KLD from Expected Value for Discrete Random Variables

Since every observation has a role in determining the probability, we have to give give importance to the ones with maximum likelihood. Hence a weighted average to all the observations are computed

$$\mathbb{E_{p\theta}}[h(X)] = \sum_{i=1}^\infty h(x_i)p_{\theta}(x_i) \tag{2. Expected Values}$$

Our goal is to find the average difference between the distributions $p_{\theta}$ and $q_{\phi}$, here expected values comes handy to calculate the average log likelihood ratio.

from eq.1 and eq.2

$$\sum_{i=1}^{\infty}p_{\theta}(x_i)log \frac {p_{\theta}(x_i)}{q_{\phi}(x_i)} \tag{3. Expected Log Likelihood Ratio}$$ $$i.e.$$ $$\large \mathbb{E_p}\left[log \frac {p_{\theta}(x)}{q_{\phi}(x)}\right ] = \sum_{i=1}^{\infty}p_{\theta}(x_i)\left[log \frac {p_{\theta}(x_i)}{q_{\phi}(x_i)}\right ] \tag{4. KL-Divergence}$$

Continuous Random Varaibles

For continuous random variables $$D_{KL}(p_{\theta} || q_{\phi}) = \int_{\mathbb{R}} p_{\theta}(x)\left[log \frac {p_{\theta}(x)}{q_{\phi}(x)}\right ]dx \tag{5. Forward KLD}$$ $$and$$ $$D_{KL}(q_{\phi} || p_{\theta}) = \int_{\mathbb{R}} q_{\phi}(x)\left[log \frac {q_{\phi}(x)}{p_{\theta}(x)}\right ]dx \tag{6. Reverse KLD}$$

They are not symmetric, i.e. $$D_{KL}(p_{\theta} || q_{\phi}) \neq D_{KL}(q_{\phi} || p_{\theta})$$ Hence it is not distance measure but divergence.

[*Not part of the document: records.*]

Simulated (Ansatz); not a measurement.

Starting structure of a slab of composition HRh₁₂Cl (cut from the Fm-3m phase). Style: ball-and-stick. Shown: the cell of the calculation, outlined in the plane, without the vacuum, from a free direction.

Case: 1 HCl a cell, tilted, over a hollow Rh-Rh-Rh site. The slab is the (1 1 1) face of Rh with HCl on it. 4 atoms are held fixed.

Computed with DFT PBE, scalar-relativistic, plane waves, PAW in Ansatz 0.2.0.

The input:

Generally $p$ is the reference distribution and $q$ is approximation. Forward KLs are the cross-entropy losses widely used in machine learning.

KL-Divergence as Loss Function

In this section let us explore how KL-Divergence is used as a loss function, from eqn.4

$$\large \sum_{i=1}^{\infty}p_{\theta}(x)log p_{\theta}(x) - \sum_{i=1}^{\infty}p_{\theta}(x)log q_{\phi}(x)$$

  • The negative part is the cross-entropy $H(p_{\theta}, p_{\phi})$
  • The positive part is the negative of entropy $H(p_{\theta}, p_{\theta})$, constant and derived from the dataset

Hence the loss function is $$\large - \sum_{i=1}^{\infty}p_{\theta}(x)log q_{\phi}(x)$$

Cats and Dogs

We created 2 situations out of our neural network,

  1. With a decent outcome and $$q_{\phi}(dog) = 0.8, q_{\phi}(cat) = 0.2$$
  2. With adversarial outcome $$q_{\phi}(dog) = 0.2, q_{\phi}(cat) = 0.8$$

Let us calculate KL-Divergence between reality and estimation

Cats and Dogs
Image Credit: www.searchenginejournal.com

Case 1: $q_{\phi}(dog) = 0.8, q_{\phi}(cat) = 0.2$

$$1.log_2 \left[\frac {1.0}{0.8}\right] + 0.log_2 \left[\frac {1}{0.2} \right]$$ $$i.e.$$ $$0.3219$$

Observation: KLD value is closer to zero

Case 2: $q_{\phi}(dog) = 0.2, q_{\phi}(cat) = 0.8$

$$1.log_2 \left[\frac {1.0}{0.2}\right] + 0.log_2 \left[\frac {1}{0.8} \right]$$ $$i.e.$$ $$2.3219$$

Observation: KLD value is far from zero

Case 3: A perfect model

$$1.log_2 \left[\frac {1.0}{1.0}\right] + 0.log_2 \left[\frac {1}{0.0} \right]$$ $$i.e.$$ $$0$$

Observation: KLD value is zero since it is a perfect model

$$\sum_{i=1}^{\infty}p_{\theta}(x_i)log \frac {p_{\theta}(x_i)}{q_{\phi}(x_i)} \geq 0$$

When two disributions are similar then the KL-Divergence value is close to zero and it increases as the intensity of differences of distributions increases

import tensorflow as tf
import tensorflow_probability as tfp
tfd = tfp.distributions
tfb = tfp.bijectors

import matplotlib.pyplot as plt

Computing KL Divergence

In this section we shall explore how to use KL-Divergence API from Tensorflow Probabilities module

Univariate Gausian Distributions

Let us compute KL divergence for two univariate normal distributions using Tensorflow Probabilities functions.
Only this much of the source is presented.